Also, I think the story involuntarily reinforces a misogynistic stereotype that I find particularly obnoxious in literature as well as in real life: that women don’t really like each other. If left to themselves, they will probably develop competitive or conflictual relationships. I think that this is a self-fulfilling prophecy, and I really wish for it to disappear from the stories I read. Especially when written by women. Another thing that perplexed me, is that sexual assault is used as a psychological trigger, for both the female victim and her partner. To be fair, the episode is organic to the story, and not just a pretext. But, even so, it’s the kind of literary trope that I don’t particularly enjoy.

The blurb of the book made me imagine something rather different. More radical. More political. More about women. It’s not the author’s fault I felt a bit disappointed reading it. Probably, if I had understood better the nature of the story, I wouldn’t have picked it at all, as this is not really to my literary taste. I’m sure other readers can enjoy it to a fuller extent, as it is, undoubtedly, a well crafted novel. The natural and the supernatural blend quite nicely and the plot is gripping enough that it is not easy to put the book down.

The story is quite unforgiving towards the banalisation of feminism, depicted as a commercial product, a brand like many others, mostly for the use of bored middle-class western women that see yoga and scrapbooking as the right way to empowerment. The critique is certainly spot on, the situations and characters described are painfully believable. However, the story doesn’t really offer any better alternative, or suggest a different approach to fight gender inequality.

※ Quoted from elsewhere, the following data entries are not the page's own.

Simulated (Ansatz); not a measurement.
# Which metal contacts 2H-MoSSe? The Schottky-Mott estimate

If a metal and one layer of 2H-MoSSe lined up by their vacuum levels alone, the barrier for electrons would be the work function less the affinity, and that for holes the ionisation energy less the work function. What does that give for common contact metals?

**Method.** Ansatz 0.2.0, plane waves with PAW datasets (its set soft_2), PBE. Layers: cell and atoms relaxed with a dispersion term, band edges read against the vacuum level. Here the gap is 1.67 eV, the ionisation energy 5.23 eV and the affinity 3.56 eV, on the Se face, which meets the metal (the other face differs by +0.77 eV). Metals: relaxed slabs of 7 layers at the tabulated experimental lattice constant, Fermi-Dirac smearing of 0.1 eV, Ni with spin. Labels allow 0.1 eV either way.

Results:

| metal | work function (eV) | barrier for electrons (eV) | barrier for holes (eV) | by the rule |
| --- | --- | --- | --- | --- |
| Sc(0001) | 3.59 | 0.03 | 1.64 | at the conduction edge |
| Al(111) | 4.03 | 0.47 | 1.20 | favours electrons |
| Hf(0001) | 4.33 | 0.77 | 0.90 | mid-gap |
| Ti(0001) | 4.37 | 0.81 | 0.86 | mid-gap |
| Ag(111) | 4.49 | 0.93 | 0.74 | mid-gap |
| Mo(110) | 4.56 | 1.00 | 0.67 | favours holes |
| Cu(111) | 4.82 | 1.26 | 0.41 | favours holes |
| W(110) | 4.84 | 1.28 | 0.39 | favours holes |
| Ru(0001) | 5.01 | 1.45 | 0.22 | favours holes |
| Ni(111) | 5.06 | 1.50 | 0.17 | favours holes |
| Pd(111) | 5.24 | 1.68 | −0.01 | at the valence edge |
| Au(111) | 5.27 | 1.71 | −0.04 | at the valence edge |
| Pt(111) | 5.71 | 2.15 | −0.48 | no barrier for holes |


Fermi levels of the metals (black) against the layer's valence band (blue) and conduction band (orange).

The real focus of the narrative is probably to be found elsewhere. It seems that the author wants to talk mostly about the power of stories, and how they shape our lives and our perception of the world. She pushes this view to the point of offering a key to explain patriarchy that is almost based on narrative archetypes. This “meta” approach is maybe too sophisticated for me, both on the sociopolitical level and the literary one. So, in the end, I had the feeling that, critique aside and even irony aside, what I was reading was, basically, a book all about men. And, honestly, I decided a while ago that I had had enough of that.